# Fresnel diffraction

In optics, the Fresnel diffraction equation for near-field diffraction is an approximation of the Kirchhoff–Fresnel diffraction that can be applied to the propagation of waves in the near field. It is used to calculate the diffraction pattern created by waves passing through an aperture or around an object, when viewed from relatively close to the object. In contrast the diffraction pattern in the far field region is given by the Fraunhofer diffraction equation.

The near field can be specified by the Fresnel number, F of the optical arrangement. When $F\gg 1$ the diffracted wave is considered to be in the near field. However, the validity of the Fresnel diffraction integral is deduced by the approximations derived below. Specifically, the phase terms of third order and higher must be negligible, a condition that may be written as

${\frac {F\theta ^{2}}{4}}\ll 1,$ where $\theta$ is the maximal angle described by $\theta \approx a/L$ , a and L the same as in the definition of the Fresnel number.

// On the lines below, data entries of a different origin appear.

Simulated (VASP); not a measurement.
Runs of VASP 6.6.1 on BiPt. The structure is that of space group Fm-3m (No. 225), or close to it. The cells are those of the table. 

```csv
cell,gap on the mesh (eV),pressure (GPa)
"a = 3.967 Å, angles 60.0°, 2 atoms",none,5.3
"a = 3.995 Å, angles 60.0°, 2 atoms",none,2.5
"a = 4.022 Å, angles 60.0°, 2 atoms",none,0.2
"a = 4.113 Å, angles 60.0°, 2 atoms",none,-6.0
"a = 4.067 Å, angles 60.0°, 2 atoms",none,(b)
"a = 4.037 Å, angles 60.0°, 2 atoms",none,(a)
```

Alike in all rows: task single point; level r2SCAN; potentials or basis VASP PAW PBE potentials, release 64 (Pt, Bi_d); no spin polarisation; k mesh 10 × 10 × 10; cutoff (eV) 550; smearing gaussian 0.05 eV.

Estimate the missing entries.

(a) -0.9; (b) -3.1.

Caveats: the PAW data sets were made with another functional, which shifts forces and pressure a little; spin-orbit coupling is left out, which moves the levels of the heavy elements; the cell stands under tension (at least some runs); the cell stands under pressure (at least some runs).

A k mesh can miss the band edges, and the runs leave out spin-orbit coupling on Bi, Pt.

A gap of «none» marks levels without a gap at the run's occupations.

The multiple Fresnel diffraction at closely spaced periodical ridges (ridged mirror) causes the specular reflection; this effect can be used for atomic mirrors.

## Early treatments of this phenomenon

Some of the earliest work on what would become known as Fresnel diffraction was carried out by Francesco Maria Grimaldi in Italy in the 17th century. In his monograph entitled "Light", Richard C. MacLaurin explains Fresnel diffraction by asking what happens when light propagates, and how that process is affected when a barrier with a slit or hole in it is interposed in the beam produced by a distant source of light. He uses the Principle of Huygens to investigate, in classical terms, what transpires. The wave front that proceeds from the slit and on to a detection screen some distance away very closely approximates a wave front originating across the area of the gap without regard to any minute interactions with the actual physical edge.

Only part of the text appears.